This is an application issued today by Mr Max Kay, the second defendant to this claim, to set aside a judgment against him that was entered on 26th February 2020. The application was first sent to the court as a draft on 10th February 2022 but was not issued or served at that time. Mr Kay did not attend the first day of the trial, for which two different explanations have been given to me involving his health and traffic problems, but he has attended at the start of the second day of the trial to pursue his application.

2.

The claim by the claimant against Mr Kay, the second defendant, is based on a guarantee of a loan for £200,000 that was signed by Mr Kay and by Mr Tyrrell, the third defendant, in October 2015. It appears that Mr Kay does not dispute that he signed that guarantee. He refers to himself in the skeleton argument that has been provided in support of the application as being the borrower in connection with the loan. He says the loan was made to him and him alone but it appears that what may be meant by that is simply that he accepts that he signed a guarantee document in relation to the full amount of the loan.

3.

What would be Mr Kay’s defence is that he suggests that, by a series of monetary payments and the transfer of other property over a period of three to four years from 2015, Mr Cole has effectively been repaid. Some detail in that regard is provided in a witness statement that Mr Kay prepared in connection with the trial, or someone on his behalf prepared, which is dated 10th February 2022. However, Mr Kay has not been an active defendant in this claim since judgment was granted in February 2020.

4.

He, frankly, accepts that he knew about the judgment about three or four weeks after judgment was entered when he found bailiffs attending at his property seeking to execute it. Although it may make no significant difference, it also is clear to me from a note recorded by the court staff on the CE file that Mr Kay attended the court building two days before the hearing of the summary judgment application asking for assistance and indicating that he wanted to apply to have that hearing adjourned. However, no application was made and Mr Kay did not attend the hearing of the application when judgment was entered.

5.

Under paragraph 8 of Practice Direction 24 in the Civil Procedure Rules, the following is provided:

“8.1 If an order for summary judgment is made against a respondent who does not appear at the hearing of the application, the respondent may apply for the order to be set aside or varied.

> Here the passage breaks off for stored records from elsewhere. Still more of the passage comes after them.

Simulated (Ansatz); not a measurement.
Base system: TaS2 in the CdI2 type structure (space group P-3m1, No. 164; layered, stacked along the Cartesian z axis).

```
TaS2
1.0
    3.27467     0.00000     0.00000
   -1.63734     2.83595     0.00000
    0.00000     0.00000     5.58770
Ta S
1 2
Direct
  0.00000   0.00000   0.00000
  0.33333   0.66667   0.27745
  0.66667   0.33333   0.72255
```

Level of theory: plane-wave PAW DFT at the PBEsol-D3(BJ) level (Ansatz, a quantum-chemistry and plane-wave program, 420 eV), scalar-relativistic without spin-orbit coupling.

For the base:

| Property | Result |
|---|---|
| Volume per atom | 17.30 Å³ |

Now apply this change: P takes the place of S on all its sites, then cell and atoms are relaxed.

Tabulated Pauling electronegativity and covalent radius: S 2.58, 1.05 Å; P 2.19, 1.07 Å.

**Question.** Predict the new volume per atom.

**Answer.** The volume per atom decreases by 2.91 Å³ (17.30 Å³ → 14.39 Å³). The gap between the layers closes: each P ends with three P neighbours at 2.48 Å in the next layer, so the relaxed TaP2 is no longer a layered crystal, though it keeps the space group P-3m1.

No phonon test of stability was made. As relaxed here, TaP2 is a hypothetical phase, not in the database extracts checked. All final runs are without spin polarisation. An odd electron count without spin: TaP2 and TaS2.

8.2 On the hearing of an application under paragraph 8.1 the court may make such order as it thinks just.”

The court is therefore given a very wide discretion. In my judgment, that discretion is to be exercised by analogy with the position where a defendant applies to set aside a default judgment which has been regularly entered. On such an application the court requires to be satisfied that the defendant has acted promptly in seeking to set aside the judgment and, further, that there is a real prospect of successfully defending the claim.

6.

There is no question but that Mr Kay has failed to act promptly in making his application to set aside the summary judgment. On his own case, he knew about the judgment against him by about the end of March 2020. He accepts that he put his head in the sand. However, it is clear that he is in communication with Mr Howarth about the substantive issues in this case and that he was aware that the proceedings were nevertheless continuing and moving towards a trial due to take place in March 2022. It is in connection with Mr Howarth’s proposed defence of the claim, I have no doubt, that Mr Kay prepared, with the assistance of a solicitor, the documents that were filed on the 9th or 10th February 2022 seeking to set aside the judgment and provide evidence at the trial. When I asked him about why the application had been made so late, Mr Kay said that he was not so much bothered about the judgment. What really mattered to him was that he wanted to be a witness and give evidence in this case.

7.

The fact that the application was not made promptly and the consequences of the lateness of the application are illustrated when one considers the question whether or not Mr Kay has a valid defence, or may have a valid defence to this claim, the only defence suggested being that the amount of the loan and any interest due has been repaid. The content of Mr Kay’s witness statement explaining how it was that repayment took place becomes highly material. There is some detail provided about a transfer of a valuable car, about the transfer of a block of nine freehold properties worth a substantial amount of money, and six individual payments in cash that are alleged to have been made.

8.

However, Mr Kay has been, so to speak, out of this litigation since March 2020 and, therefore, has not given disclosure in the way that he would have done as a defendant had he remained an active participant. Further, Mr Cole, the claimant, has perfectly properly not addressed in his evidence, or in his preparation for this trial, questions of whether or not Mr Kay repaid the loan in the way that is now alleged in Mr Kay’s witness statement. If those matters were to become live, I have no doubt that it would be necessary to adjourn this trial so that the appropriate processes of disclosure and preparation of witness evidence in relation to all those issues, which are not otherwise live issues at this trial, could be prepared and dealt with justly between the parties.

9.

There being no good explanation for why the application to set aside the judgment was only issued today, I am unable to accede to that application. It is clearly far too late at this stage to allow Mr Kay now to seek to defend because it would mean that the trial could not proceed fairly at this stage. The court only in very rare circumstances adjourns the date of the trial when the parties are otherwise prepared for it and able to proceed. My rejection of Mr Kay’s application is therefore on the basis that it is simply too late now to allow it. I do not make any decision as to whether or not what he says is a valid defence to the claim against him is true or false. It is simply too late for those matters to be fairly investigated at the trial now and I therefore refuse the application for those reasons.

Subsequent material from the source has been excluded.